20 November 2009

Over the Wall and back again

Jane's diary: Wittenberg, 20.11.1989
What a weekend! I was so tense on Thursday, the train to Berlin was late and I had to work hard to keep calm. Then to the foreigners' registration office at Alexanderplatz in East Berlin. Finally after a bit of to-do the man at the office gave me an exit and re-entry visa meaning I could go to West Berlin and come back to the GDR. I tried to phone West Berlin and it just wouldn't work. All lines engaged. It's been like that for days I reckon.

Walking along Friedrichstrasse towards Checkpoint Charlie I bumped into Christa Gengel (ecumenical officer of the Evangelical Church of the Union) and Keith Forecast (moderator of the United Reformed Church general assembly). Quite a ridiculous coincidence, the previous evening he had been preaching in Mansfield Chapel (in Oxford where I did my theology studies) and they had said, 'Of course you won't see Jane but if you do, tell her we miss her and give her our love'. Suddenly I felt a pang of homesickness for them all, miles away from German Sachlichkeit.

It was interesting to speak about the current situation with Christa Grengel. The woman who works with Christa looks well and relaxed, opening the borders really has opened people up. But Christa Grengel seems rather pessimistic about the way ahead - things are going too quickly, the church had proposed the gradual opening of the border and not the current free for all.

Were there any native Berliners in East Berlin at all? Everyone I tried to ask the way was Polish or Russian or from outside Berlin. Very odd.

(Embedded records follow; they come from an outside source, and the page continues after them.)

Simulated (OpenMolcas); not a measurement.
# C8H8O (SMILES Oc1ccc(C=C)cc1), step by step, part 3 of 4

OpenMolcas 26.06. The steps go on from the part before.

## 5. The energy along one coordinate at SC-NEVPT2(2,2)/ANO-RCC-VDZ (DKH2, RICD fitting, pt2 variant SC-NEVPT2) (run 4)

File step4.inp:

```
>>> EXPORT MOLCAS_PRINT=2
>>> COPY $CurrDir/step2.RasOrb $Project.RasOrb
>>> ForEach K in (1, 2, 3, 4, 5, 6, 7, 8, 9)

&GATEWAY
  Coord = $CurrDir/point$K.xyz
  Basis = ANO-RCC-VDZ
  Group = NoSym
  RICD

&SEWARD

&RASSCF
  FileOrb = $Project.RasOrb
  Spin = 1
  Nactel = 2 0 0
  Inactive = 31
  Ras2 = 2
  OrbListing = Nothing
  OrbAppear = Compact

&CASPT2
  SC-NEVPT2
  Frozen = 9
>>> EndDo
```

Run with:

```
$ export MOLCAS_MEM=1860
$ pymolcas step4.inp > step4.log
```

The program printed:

Finally, after my interrupted evening I crossed at Friedrichstrasse, much quieter than earlier. So strange, the whole atmosphere was so different, much more friendly. It was so incredible to be on the S Bahn to Bahnhof Zoo in West Berlin. Then on to our friend Horst's where Stephen had arrived as well as other visitors from the GDR.

West Berlin was like I have never known it - but then it's never been like this. What an incredible atmosphere. All along the Wall people have their hammers and chisels and are making holes in it, taking chunks away to sell to the Americans - now the West Berlin police are doing their best to protect the wall. At Potsdamer Platz - what used to be the heart of an undivided Berlin, a new crossing point has been made, the Wall simply torn down. Nearby British solidiers are doling out free tea and coffee (a very British form of deterrence), with the East German border guards looking on.

A truly amazing weekend but at the end I had to walk back into East Berlin through Checkpoint Charlie by myself. Stephen came with me to the border and went through first but the border guards still wouldn't let him into the GDR. He came back out and said they had been much more friendly than the last time he had been refused entry but their records still said that he was "unwanted" in East Germany. So through the dark streets of East Berlin with tears on my cheeks to take the train back to Wittenberg.


2 comments:

Bishop Alan Wilson said...

Paperback history always makes it sound as though everyone was instantly set free, or whatever. Thank you, Jane, for capturing that moment in history when the wabbit had run off the cliff, but was still 100 ft off the ground, suspended in space amnd running hard...

Jane said...

glad you enjoy reading - it has had rather a lot of the alcohol and lust edited out but I am amazed at how much I had forgotten - but I remember the tearful walk up Friedrichstrasse from Checkpoint Charlie that day - that was hard ...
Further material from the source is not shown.